Fight for justice for early childhood teachers begins in court

The IEUA’s national equal remuneration case for early childhood teachers is now before the Fair Work Commission.

The case has required extensive preparation by the IEUA’s legal team and relies on brave teachers coming forward as witnesses.

It argues that early childhood teachers are paid less than teachers in schools, despite having the same degrees and undertaking the same accreditation process, because they are mostly women.

The witnesses include early childhood teachers who will explain their roles, and equivalent male primary school teachers and engineers.

One witness is the IEU’s ECS Vice President Gabe Connell.Connell (right) was Director at Albury Preschool for almost 20 years, but recently moved into a new role teaching two days a week and acting as an accreditation supervisor for NESA.

She is relishing the chance to work directly with children again and assist graduate teachers thrive and survive in the profession.

While having some trepidation about being a witness, Connell said it was well worth it.

“As the IEU has been saying for a long time, teachers are teachers. With the same qualifications as a primary school teacher and the same accreditation, we should be paid accordingly,” Connell said.

“There’s a huge problem with attracting and retaining teachers to the early childhood profession.

“Many do degrees that qualify them to teach primary as well, and they start on $20,000 a year more if they go into a primary school rather than an early childhood setting.

“Sometimes, if there’s no job in the local primary school, they will come into early childhood then move on. That’s even easier now everyone is accredited.

“It’s regulated that children have access to a qualified early childhood teacher in an early childhood setting, but soon no one will be able to find a teacher.

“Research shows 600 hours of early childhood education delivered by a degree qualified teacher provides the best outcomes for children.”

Connell said her own preschool introduced pay parity two years ago and still managed to provide low fees for parents.

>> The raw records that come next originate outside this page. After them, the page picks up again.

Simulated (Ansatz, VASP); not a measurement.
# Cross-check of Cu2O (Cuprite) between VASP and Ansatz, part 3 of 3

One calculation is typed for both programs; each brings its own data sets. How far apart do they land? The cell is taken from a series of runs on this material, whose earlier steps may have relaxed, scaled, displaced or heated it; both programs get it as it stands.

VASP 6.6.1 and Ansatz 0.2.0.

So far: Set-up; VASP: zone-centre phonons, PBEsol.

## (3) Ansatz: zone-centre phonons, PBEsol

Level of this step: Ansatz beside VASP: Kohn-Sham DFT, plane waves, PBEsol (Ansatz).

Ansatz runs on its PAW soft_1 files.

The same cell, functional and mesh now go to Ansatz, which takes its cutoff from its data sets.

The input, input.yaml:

“I’m worried the private sector will put up the argument that higher wages will lead straight to higher fees and a lack of affordability for parents.

“But if it’s incremental it can be done. It’s good business management. Let’s hope sense will prevail.”

Sri Hilaire (right) is perfectly positioned to provide testimony, as she has worked in a primary school, long day care and a preschool since graduating in 2000.

While she acknowledges there are similarities between a primary teacher and an early childhood teacher’s role –working with a curriculum and planning and programing - she said the early childhood teacher’s role was broader, concerning holistic child development while upholding the National Quality Framework, which includes the national law and regulations.

“In early childhood education, there’s a wide range of emerging competencies we support through play; verbal and non verbal communication skills, social skills, creativity, literacy, numeracy, scientific thinking and developing positive dispositions for learning,” Hilaire said.

“Children need planned opportunities to develop their strengthening sense of agency, responsibility and resilience in order to see themselves as competent and capable learners. Early childhood teachers foster emotional wellbeing, support gross and fine motor skills development, and actively teach good hygiene practices and nutrition.

“They work closely with families and the community to promote the best interests of children. It is a very wide ranging role.”

Hilaire said acknowledging the professionalism of early childhood teachers would be a first step to changing the community’s attitude to the sector, so it is no longer just seen as babysitting.

Another strong witness for the IEUA’s case is Emma Cullen (right).

Cullen has taken 12 month’s leave as Director at Abbotsford Long Day Care Centre to go to Norfolk Island to help transition the only unregulated preschool to a regulated long day care centre, and generally help improve early childhood education and care on the island.

Cullen will give her evidence to the commission via telelink.

She said early childhood teachers have been regarded for too long as “nice ladies who look after children” with no comprehension of the crucial role of early education in a child’s development, or the need for a university qualified teacher in that role.

“These misunderstandings about early childhood education flow on to the respect that we receive as well as the pay,” Cullen said.

“I hope the outcome of this case can go some way to address both these issues.”

The final outcome of the case is expected to be known in early 2019.

Sue Osborne

Members’ comments in support of the campaign

“Having been a preschool teacher/director for over 37 years, the pay rate for qualified early childhood teachers has been way below that of teachers in other sectors and the workload is the same, if not more for early childhood teachers. This is an important step to bring wage parity so the sector can attract quality teachers who will stay in the sector because they are respected and acknowledged as teachers. Our children deserve quality and teachers should not be discriminated against because their skills are best utilised in the early childhood sector.”

“I have two beautiful women in my family who are both early childhood teachers. They put their heart and soul into giving the best possible care they can for the children they look after, but what is becoming the ‘norm’ is that they do not get the recognition they deserve. Early childhood teachers are entitled to the same wages as primary school teachers. They are far more than just so called ‘babysitters’. The demands are greater as they help these little people have the best start they can have in life.”

“I collect my little grandchildren from preschool regularly and these teachers are saints. Their work is hard and tiring and they have such an influence on the youngest and most vulnerable members of our society. I support wholeheartedly their claim for equal pay with primary school teachers.”

“I am an early childhood educator. I have a degree. I moved out of preschool settings to focus on special education in an independent school. Before I did this I was on the same wage as a teacher’s aide at my new school setting. I also felt that I was seen as a simple babysitter in preschool settings. I learnt in my degree that the first five years of life are crucial in a child’s development and still believe this to be true. Early childhood education is my passion and this pay disparity is utterly ridiculous. I fully support equal pay for early childhood educators.”